Anyone had this site start scraping theirs?
It's seems like a bit of an issue, scraping, linking to and taking content.
I have most of my site now linked via updowner.com
Surely google should know about this and deindex the site. I did a quick search and it comes up in the search.
Anyone have any advice on how to block bots that I don't want coming in via robots or htaccess
I don't have vast knowledge of scraping but I have looked into it. If you have RSS feeds set up, then it's very easy for scrapers to automate your content onto theirs through these feeds. There are also specialist programs set up to scrape information (outside of RSS feeds). I'm not aware of any ways to block these apart from disable the RSS.
What I have seen is that most websites that form content from scraping others, are usually very poor quality and heavily focused on advertising.
For SEO purposes, Google only recognises the site where the original content came from, so don't worry if others are ripping content from your site. If your content is unique, then you really have nothing to worry about.

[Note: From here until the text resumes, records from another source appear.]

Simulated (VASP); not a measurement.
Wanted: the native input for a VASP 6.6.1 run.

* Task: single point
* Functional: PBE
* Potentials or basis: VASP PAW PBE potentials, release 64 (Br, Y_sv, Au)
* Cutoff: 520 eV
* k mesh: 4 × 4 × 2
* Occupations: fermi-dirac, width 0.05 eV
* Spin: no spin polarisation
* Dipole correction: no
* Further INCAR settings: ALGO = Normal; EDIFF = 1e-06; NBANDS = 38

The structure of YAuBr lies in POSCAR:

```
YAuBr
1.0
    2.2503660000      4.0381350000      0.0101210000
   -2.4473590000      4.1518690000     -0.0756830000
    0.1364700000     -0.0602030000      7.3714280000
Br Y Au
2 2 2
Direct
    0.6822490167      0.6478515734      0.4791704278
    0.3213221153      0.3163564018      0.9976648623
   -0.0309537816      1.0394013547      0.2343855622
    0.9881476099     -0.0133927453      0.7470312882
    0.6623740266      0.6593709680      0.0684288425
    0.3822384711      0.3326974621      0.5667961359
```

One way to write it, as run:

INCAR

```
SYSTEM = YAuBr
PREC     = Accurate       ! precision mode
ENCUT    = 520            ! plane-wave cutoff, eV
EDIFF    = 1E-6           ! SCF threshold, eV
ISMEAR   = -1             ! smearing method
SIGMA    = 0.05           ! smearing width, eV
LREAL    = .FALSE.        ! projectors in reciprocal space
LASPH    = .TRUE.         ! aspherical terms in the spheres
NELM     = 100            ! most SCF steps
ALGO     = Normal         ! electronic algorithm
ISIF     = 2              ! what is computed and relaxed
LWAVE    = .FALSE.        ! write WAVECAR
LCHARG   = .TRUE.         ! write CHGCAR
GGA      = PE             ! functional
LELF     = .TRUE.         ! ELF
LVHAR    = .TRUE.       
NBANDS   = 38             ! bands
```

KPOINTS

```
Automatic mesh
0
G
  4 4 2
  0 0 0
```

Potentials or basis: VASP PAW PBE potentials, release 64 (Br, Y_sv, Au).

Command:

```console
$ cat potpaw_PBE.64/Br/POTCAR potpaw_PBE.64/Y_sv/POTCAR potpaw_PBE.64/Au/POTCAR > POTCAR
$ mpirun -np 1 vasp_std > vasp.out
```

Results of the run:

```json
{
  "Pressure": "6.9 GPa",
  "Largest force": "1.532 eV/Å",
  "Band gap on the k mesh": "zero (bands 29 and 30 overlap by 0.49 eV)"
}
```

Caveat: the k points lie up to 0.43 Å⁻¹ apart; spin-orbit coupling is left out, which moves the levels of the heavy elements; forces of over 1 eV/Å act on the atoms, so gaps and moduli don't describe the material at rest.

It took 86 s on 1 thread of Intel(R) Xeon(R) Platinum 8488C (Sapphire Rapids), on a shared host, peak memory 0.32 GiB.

Make sure that pages where information may be scrapped have reference back to you site. That way it's free advertising and extended PR. See scraping as a pat on the back for you - i.e. for providing great content that others want to promote.
robots.txt is useless for blocking unwanted bots, as bots don't have to obey it and badbots are the least likely to take any notice of it. If you know the user-agent string or IP address for the particular bot, you can block it via .htaccess.
I think I will set up one of those bot traps.
1 other question in, what size / line length should .htaccess file be kept to to ensure speed.